Deputy President Cyril Ramaphosa had to defend himself against accusations of being the corporate "parrot" talking for platinum-mining company Lonmin during a day of heated cross-examination at the Marikana Commission yesterday.

Ramaphosa, a non-executive director of Lonmin at the time of the bloody unprotected strike at the company's Marikana operation - which left 44 people dead in 2012 - was questioned on what he expected to be the result of the political pressure he was said to have been exerting on various cabinet ministers during the strike.

The sincerity of his claim that his actions were primarily to "stop the killings" was disputed by lawyer Dali Mpofu.

Mpofu is representing the survivors, arrested on August 16 2012, of the police shooting that killed 34 miners at Marikana.

He suggested that Ramaphosa, despite his trade union background, had "sold out" to "white capital".

Mpofu put it to Ramaphosa that he had unquestioningly accepted Lonmin's "characterisation" of the strike as "dastardly criminal" and not merely labour unrest, and had "parroted" this characterisation to former police minister Nathi Mthethwa and former mining minister Susan Shabangu in an attempt to get the police to act in a "more pointed way" to end the dispute.

Ten people, including two Lonmin security guards, police and miners had been killed in the days leading up to August 16.

Mpofu said Ramaphosa's role in the Marikana strike were contrary to what it should have been as a black economic empowerment partner. Instead of transforming corporate thinking at Lonmin he had been "assimilated" and had "sold out . for 30 pieces of silver".

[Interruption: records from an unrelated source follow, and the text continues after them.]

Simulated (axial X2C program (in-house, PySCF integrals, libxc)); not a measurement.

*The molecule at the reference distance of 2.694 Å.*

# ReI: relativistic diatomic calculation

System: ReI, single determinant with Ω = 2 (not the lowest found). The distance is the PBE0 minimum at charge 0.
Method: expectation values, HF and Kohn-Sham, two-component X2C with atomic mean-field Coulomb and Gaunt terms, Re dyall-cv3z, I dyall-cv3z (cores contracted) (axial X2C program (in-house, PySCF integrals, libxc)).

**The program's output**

"This is not the role of BEE partners. You should have told them that this is not a situation where one must kill our people," Mpofu told Ramaphosa, who had earlier stressed that he had advocated negotiating with the miners.

Ramaphosa maintained on several occasions that his request that Mthethwa get the police to act in "a more pointed way" was not about killing miners but about increasing the police presence at the mine and getting the police to do their "normal work", which was to investigate the murders and make arrests.

Mpofu said he would argue that Ramaphosa, Mthethwa and others in the police hierarchy should face murder charges.